Restaurant: Ontology

When developing any Ontology, it important to define the following aspects:

Purpose: The purpose of this Ontology is the conceptual design of a Restaurant with a special focus on Spatial Planning.

Scope: This Ontology contains concepts like the key functional areas of the Restaurant, the different types of Restaurants, particular functions the Restaurant has to fulfill, the Infrastructure needed to support its smooth operation, and the Building elements of the Restaurant.

Intended Users: The intended Users are the Designers and Engineers who are involved in the designing process of a Restaurant.

Intended Use: This Ontology can be used as a Knowledge base for the basic conceptual design of a Restaurant with a focus on spatial planning. Since a vast amount of knowledge and time is required to prepare an extensive Ontology, only basic concepts have been listed in this one. This Ontology can however be developed further by refining and adding more data.

Background Research

Once I decided to work on Restaurant Ontology, I researched extensively to look into how a Restaurant is planned and what design considerations have to be made to design one. A Restaurant is a complex system that has very specific needs that have to be fulfilled for its smooth operation.

Creating a restaurant design and floor plan involves knowing every anthropometric viability, that is, the space required for human sitting and movement, the area you have, and making optimum utilization of the space, keeping in mind the requirements of the restaurant business.[Ref1] The spatial arrangement in the restaurant layout should be done in such a way that the Front-end of the restaurant, which includes the Entrance and Reception, Waiting Area, Cashier’s Desk, and Dining Area are well connected to the Back-end of the restaurant, which includes the Restaurant Kitchen, Pantry, Storage, and Administration Area. [Ref 2]

Hence, designing a restaurant is a complex process that has multiple steps. The first and foremost step in designing a restaurant is to determine its use. Whether it is going to be used as a Fine Dining Restaurant offering a full service, a Fast Food Joint with Quick Service, or a street-side Cafe. Depending on the usage of the Restaurant, the functional area of the Restaurant and space per person differs, and depending on the number of seating capacity, the Area of the Restaurant is calculated.

area-requirement

Table 1.1 [Ref 3]

The ratio of Guest area to Staff area also differs depending on the type of Restaurant. For example, for an elegant Fine Dining Area which offers full service having an extensive menu which has to be served in several courses, the Staff area is calculated as 40% of the Restaurant area which would provide for easy and efficient movement of food to the table. For a fast-food restaurant which has a fixed menu and mostly pre-packaged food, the Staff area is 25% of the total area.

But regardless of the usage, each restaurant has certain functions that are critical for its smooth operation and require infrastructure that supports its function. The main function of a restaurant is to provide satisfaction to Customers and prove Profitable to the Owners. These functions have been discussed further in the Restaurant Function classes section.
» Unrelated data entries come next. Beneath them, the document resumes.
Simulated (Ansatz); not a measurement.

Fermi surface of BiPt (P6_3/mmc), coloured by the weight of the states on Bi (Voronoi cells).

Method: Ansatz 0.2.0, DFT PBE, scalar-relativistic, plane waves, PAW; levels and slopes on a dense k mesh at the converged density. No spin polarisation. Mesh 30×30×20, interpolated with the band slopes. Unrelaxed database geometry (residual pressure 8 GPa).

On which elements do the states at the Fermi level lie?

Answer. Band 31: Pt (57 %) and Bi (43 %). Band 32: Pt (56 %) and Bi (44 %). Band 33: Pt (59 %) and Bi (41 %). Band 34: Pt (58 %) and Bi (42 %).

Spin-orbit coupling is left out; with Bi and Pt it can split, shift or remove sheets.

The restaurant also has to follow the City’s Restaurant Guideline, and which varies regionally and Health and Safety Regulations. Most of the City guidelines provide a list of requirements which focus on its Visibility, Architectural & Interior details as well as Infrastructure like Water supply, Sewage, and Garbage disposal, HVAC and Plumbing among others which it has to fulfill to obtain building permits and which are necessary for the smooth operation of the Restaurant throughout its lifetime.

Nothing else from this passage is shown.